CPA in turn expresses its deep concern over the continuing erosion of the right of Sri Lankans to exercise their franchise at local government elections. The government is responsible for this erosion through the abuse of the President’s power to promulgate Emergency Regulations (ERs) under the Public Security Ordinance (PSO). CPA also fears that any legislation resembling the publicly released outlines of the proposed Jana Sabha and Colombo Metropolitan Corporation Bills will deprive citizens of the fundamental civil right to elect decision-makers at the local authority level.

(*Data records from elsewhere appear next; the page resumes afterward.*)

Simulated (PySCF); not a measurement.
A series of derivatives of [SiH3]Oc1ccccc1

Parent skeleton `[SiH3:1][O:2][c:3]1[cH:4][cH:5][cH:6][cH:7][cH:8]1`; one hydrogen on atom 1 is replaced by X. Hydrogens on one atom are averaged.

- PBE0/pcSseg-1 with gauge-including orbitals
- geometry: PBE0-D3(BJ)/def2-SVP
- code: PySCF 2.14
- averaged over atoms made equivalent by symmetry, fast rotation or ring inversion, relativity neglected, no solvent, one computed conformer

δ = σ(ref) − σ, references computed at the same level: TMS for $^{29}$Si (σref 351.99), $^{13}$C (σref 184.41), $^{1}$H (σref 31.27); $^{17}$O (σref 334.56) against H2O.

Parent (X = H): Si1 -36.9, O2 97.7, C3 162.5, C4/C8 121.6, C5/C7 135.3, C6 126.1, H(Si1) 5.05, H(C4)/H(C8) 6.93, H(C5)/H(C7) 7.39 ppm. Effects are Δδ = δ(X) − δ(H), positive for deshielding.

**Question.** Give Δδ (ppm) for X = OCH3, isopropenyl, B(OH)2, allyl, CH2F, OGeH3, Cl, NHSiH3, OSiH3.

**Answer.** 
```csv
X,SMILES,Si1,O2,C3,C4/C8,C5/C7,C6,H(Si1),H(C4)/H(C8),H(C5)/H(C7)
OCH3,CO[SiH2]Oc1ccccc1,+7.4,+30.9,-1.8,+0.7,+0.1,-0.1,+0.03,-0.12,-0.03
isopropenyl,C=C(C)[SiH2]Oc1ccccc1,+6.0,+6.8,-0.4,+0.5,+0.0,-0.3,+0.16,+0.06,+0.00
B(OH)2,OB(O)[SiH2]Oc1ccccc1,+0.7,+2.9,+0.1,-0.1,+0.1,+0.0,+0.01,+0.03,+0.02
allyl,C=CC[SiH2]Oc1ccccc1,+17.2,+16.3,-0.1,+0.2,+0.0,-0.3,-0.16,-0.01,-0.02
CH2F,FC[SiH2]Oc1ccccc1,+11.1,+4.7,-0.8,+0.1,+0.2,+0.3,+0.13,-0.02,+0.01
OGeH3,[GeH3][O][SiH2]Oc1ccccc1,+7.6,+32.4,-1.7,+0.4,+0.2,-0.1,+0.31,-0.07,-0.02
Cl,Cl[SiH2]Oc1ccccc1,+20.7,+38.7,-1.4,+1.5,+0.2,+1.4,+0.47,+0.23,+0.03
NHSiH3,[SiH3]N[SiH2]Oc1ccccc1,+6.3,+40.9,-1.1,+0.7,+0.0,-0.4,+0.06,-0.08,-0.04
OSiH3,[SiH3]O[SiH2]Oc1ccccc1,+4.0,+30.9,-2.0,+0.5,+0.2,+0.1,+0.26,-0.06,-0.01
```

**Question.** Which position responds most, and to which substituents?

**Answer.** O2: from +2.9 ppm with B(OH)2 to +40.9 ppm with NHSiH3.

The most basic of expectations in a democracy is that elections are held periodically according to law. We are concerned that the government is steadily undermining this expectation in relation to the local government level. The appointment in July 2009, through E.R. No. 1 of 2009, of a Competent Authority who continues to exercise all the powers otherwise exercisable by elected members of the Colombo Municipal Council portended this trend. In January of 2011, the President once again used his power to promulgate ERs to artificially extend the term of office of the members of 22 local authorities until the 30th of June 2011, thus preventing elections from being held at four year intervals as demanded by law. While the government publicly cited the Cricket World Cup as the reason for the postponement of elections, more than eight weeks after the conclusion of the World Cup, there is still no sign of elections being held. Instead, in March 2011, E.R. No. 3 of 2011 further extended the term of office of the members of the same 22 local authorities to 31st December 2011.

We are unequivocally of the view that the use of emergency powers in day-to-day governance in peacetime is an abuse of those powers and unacceptable in a democracy. The use of emergency regulations to execute the presidential fiat in relation to local government is not only plainly illegal and beyond the scope of the powers conferred by the PSO, but it is also a partisan usurpation of and interference with the democratic structures that are closest to the people. This evinces not only the dangers of the continuation in force of the state of emergency and the normalisation of these extraordinary powers in civil administration, but also the government’s tendency to centralisation and executive unilateralism.

Meanwhile, Cabinet has reportedly authorised plans to set up a Colombo Metropolitan Corporation, which by all accounts will be chaired by an unelected official directly appointed by either the President or a Cabinet Minister. This body will reportedly exercise supervisory and executive authority over the existing local authorities in the Colombo metropolitan area. With the Bill expected to be presented to Parliament later this year, CPA fears that voters in the Colombo area will not be able to meaningfully exercise their franchise at the local level. Cabinet has also decided to proceed with the country-wide establishment of Jana Sabhas with similar supervisory and executive authority over local authorities. The membership of these Jana Sabhas will not be limited to elected officials, who will likely find themselves a minority within these bodies, which will comprise civil servants, direct ministerial appointees and heads of local authorities.

Taken together, CPA believes that these interferences and initiatives with regard to local government represent a grave assault on the franchise and associated fundamental human rights, which constitute the democratic entitlement of Sri Lankan citizen.